Another misguided knee-jerk reaction is to reject reliance on rating agencies and do your own credit analysis, Epstein says. First, it's na??ve to think that a corporate treasury department can muster the resources to out-Moody Moody's across a broad spectrum of securities. Second, the rating agencies have been shaken up by their embarrassing downfalls. Now, under the stern glare of regulators and lawmakers, they will be considerably more reliable than they have been in the past. And there just isn't a realistic alternative, he concludes.

You can't get away from relying on agency ratings by turning to outside investment managers, Epstein points out. Most outside investment managers also rely on agency ratings or stick to securities whose creditworthiness is so transparent as not to require in-depth credit analysis.

Managers who do independent credit analysis usually do it to find undervalued instruments that represent investment opportunities–engaging in the very risk treasury staffs are most anxious to avoid these days, he notes.

But Epstein agrees that many corporate investment policies are flawed and need to be rewritten. An old policy might limit the portfolio to 10% in asset-backed securities, or worse yet, to 10% in asset-backed securities by any one issuer, as long as they're rated AA or better, he illustrates. A broker could push ARSs that technically would be from different issuers with different CUSIP numbers, but they would be fundamentally the same and build a dangerous exposure. "If one went bad, they'd probably all go bad," he explains.

A good investment policy going forward, says Anthony J. Carfang, founding partner of Treasury Strategies Inc. in Chicago, will apply risk and diversification standards at the portfolio level, not just restrict individual instruments. And they will more precisely enforce diversification among asset types by imposing stricter, more granular limits, except that no limits should be placed on insured bank deposits, Treasuries or on Treasury, government or prime institutional money funds, he says. Investment must not operate as a separate treasury silo but be integrated into the company's core liquidity management strategy, supported by a solid technology platform, Carfang insists.

You have to manage not just for safety, liquidity and yield but also for portfolio exposure, Epstein agrees. The mechanisms built to prevent too much exposure to a single issuer or a single asset class didn't work well. "There are a lot of ways to slice and dice a portfolio to prevent undue exposures, but it's something treasury staffs need to rethink," he says. Instead of relying on simple labels, probe deeper into portfolio exposures and then slice and dice to control those exposures, he advises. For example, you can control exposure to certain industries with limits on how much paper you can hold from financial issuers, with sublimits for banks, insurance companies and brokers. But be consistent and don't move a group of issuers from one category to another, he advises.
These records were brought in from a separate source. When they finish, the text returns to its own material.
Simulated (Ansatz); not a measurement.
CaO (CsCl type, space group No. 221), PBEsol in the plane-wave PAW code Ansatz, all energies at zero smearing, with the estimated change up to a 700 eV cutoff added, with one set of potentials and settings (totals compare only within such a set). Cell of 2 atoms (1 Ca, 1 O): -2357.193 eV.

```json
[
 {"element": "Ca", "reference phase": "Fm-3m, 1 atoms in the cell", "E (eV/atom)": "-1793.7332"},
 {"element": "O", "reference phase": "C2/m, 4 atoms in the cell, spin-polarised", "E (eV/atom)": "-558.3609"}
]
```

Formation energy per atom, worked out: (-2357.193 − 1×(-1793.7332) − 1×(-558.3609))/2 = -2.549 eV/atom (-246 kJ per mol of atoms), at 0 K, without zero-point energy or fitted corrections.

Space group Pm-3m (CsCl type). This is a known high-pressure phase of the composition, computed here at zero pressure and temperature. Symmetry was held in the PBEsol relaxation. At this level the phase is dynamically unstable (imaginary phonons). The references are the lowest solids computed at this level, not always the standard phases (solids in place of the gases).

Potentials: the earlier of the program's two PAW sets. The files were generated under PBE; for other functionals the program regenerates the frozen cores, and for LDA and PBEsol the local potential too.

Wall Street did pull a fast one to get a lot of ARSs, including those backed by credit default swaps, highly rated, Epstein concedes. Evidence of a growing problem was widely ignored. "Credit default swap spreads widened to the greatest ever, yet treasuries continued to buy them. Many cash managers probably didn't know there was a credit default swap index. If they knew and watched it, they probably saw it was time to get out."

You don't have to reinvent the wheel, Deutsch points out. A lot of companies are going through the process of revising investment policies now and asking trusted advisers for help. Those advisers are familiar with emerging best practices and can offer advice or even sample language, he notes. "If you use outside managers, have a dialogue with those managers about what they're seeing and how they think you can draft a policy that fits your intended strategy," he says.

Treasuries need to stop relying on brokers as investment advisers they don't have to pay.If you allocate cash to an outside investment manager, be sure to use one who charges an asset-based fee, and steer clear of any that make their money on spreads, Deutsch recommends. Start with agency ratings, but dig deeper to see what is behind the ratings, especially for complex securities, Deutsch advises.